Talk:Q475488

From Wikidata
Jump to navigation Jump to search

Autodescription — EPUB (Q475488)

description: e-book file format standard by the International Digital Publishing Forum
Useful links:
See also


Untitled[edit]

@Toto256: I recently noticed that mimetypeapplication/epub+zip is listed as a ffid for this item. Is this info from PRONOM? Is it possible that this is meant as a container signature? A colleague brought this up to me in work to extend Siegfried (Q59982409) to reuse data from Wikidata. We are interested in discussing how to structure container signatures in Wikidata. We'd like to get your input on modeling this data, if you're interested. YULdigitalpreservation (talk) 19:33, 9 July 2020 (UTC)[reply]

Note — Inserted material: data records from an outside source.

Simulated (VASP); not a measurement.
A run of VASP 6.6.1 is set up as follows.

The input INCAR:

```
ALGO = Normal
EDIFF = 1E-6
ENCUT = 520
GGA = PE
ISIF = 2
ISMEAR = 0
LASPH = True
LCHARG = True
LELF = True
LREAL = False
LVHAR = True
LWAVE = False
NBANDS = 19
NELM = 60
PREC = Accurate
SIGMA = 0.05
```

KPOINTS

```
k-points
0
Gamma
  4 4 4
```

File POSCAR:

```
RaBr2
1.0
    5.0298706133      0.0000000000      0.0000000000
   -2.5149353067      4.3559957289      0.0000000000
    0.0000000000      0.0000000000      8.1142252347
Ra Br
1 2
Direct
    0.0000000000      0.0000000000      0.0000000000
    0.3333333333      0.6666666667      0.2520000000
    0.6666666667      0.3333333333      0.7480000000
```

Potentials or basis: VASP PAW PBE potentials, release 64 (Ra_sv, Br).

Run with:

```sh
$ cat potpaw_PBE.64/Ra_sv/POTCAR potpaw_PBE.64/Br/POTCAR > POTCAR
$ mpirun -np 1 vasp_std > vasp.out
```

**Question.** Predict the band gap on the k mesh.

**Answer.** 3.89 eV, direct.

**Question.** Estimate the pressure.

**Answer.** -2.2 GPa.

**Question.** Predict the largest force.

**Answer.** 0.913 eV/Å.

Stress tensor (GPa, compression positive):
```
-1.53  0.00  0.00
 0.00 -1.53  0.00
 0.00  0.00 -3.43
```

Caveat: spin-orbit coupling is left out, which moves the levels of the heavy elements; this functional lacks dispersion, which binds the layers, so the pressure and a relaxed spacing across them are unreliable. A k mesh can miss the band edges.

Indeed, an well-formed epub is supposed to have as it's first item a text file containing the mimetype with no compression (see https://www.w3.org/publishing/epub3/epub-ocf.html#sec-zip-container-mime). So the string mimetypeapplication/epub+zip is a magic string for this format. Toto256 (talk) 20:49, 9 July 2020 (UTC)[reply]
Hi @Toto256:, it would be great to have you involved in a further discussion about how to structure that particular signature. My question is, that, do you think there is enough information encoded in the Wikidata record here? We know there's going to be a file with mimetype/... as the magic number that we can find in the EPUB structure. But will everyone arriving at this record know that they have to process a ZIP file first to reach that file and read the magic number? As Kat says, we have been discussing it a bit the last few weeks. I need to sit down to write a shape expression. If you're interested in reviewing that, it would be great. Beet keeper (talk) 00:05, 13 July 2020 (UTC)[reply]
Hi @Beet keeper:, sorry for not answering before... In fact, in the case of an epub, we are talking about a "normal" signature. Indeed, the specifications require that the file with the mimetype is the first and it MUST not be compressed (directly stored). So there is no need for processing any ZIP (the ZIP processing is only needed when you need to access the actual content). You just need to jump to the 30th bytes and directly read the string. Moreover, these signatures are referenced in the specifications under "Magic numbers". I hope my explanations are clear and that they answered your questions. Toto256 (talk) 13:01, 15 July 2020 (UTC)[reply]
Furthermore, be aware that this is a quite unique case for formats using ZIP container. Usually, like for docx, xlsx, and others, you really need to process the ZIP container to find specific patterns in order to find the format. This is a matter to investigate and probably need another property like "container signature" to be properly handle... Cheers Toto256 (talk) 13:08, 15 July 2020 (UTC)[reply]
Thanks for the clarification @Toto256:. I spent a bit of time with the signature and some samples today and can see how this appears in the byte-stream. Beet keeper (talk) 20:07, 25 July 2020 (UTC)[reply]

@Toto256: Another question. What do you think of the way the file format identification pattern is recorded here in Wikidata? It looks like the reference needs updating so that both reference Kessler's format page. Do you agree? The relativity is only set for the ASCII statement too. Would it be more consistent to have it set for both? What do you think about how usable this is in general? Could it be better to record a signature like this using PRONOM-like syntax? fmt/483: 504B0304{26}6D696D65747970656170706C69636174696F6E2F657075622B7A6970? I'd argue it captures the EPUB specification for the magic number a little more accurately. We wouldn't have to parse and take into account the two different encoding values. Beet keeper (talk) 20:07, 25 July 2020 (UTC)[reply]

Hi @Beet keeper: you are correct saying the single PRONOM-like signature is probably a better choice: indeed, I don't think there is concensus if two signature statements are linked by an OR or an AND. If I remember correctly when I insert the statements it was also a way to demonstrate different ways of expression. So feel free to make it better ;-) Toto256 (talk) 08:38, 26 July 2020 (UTC)[reply]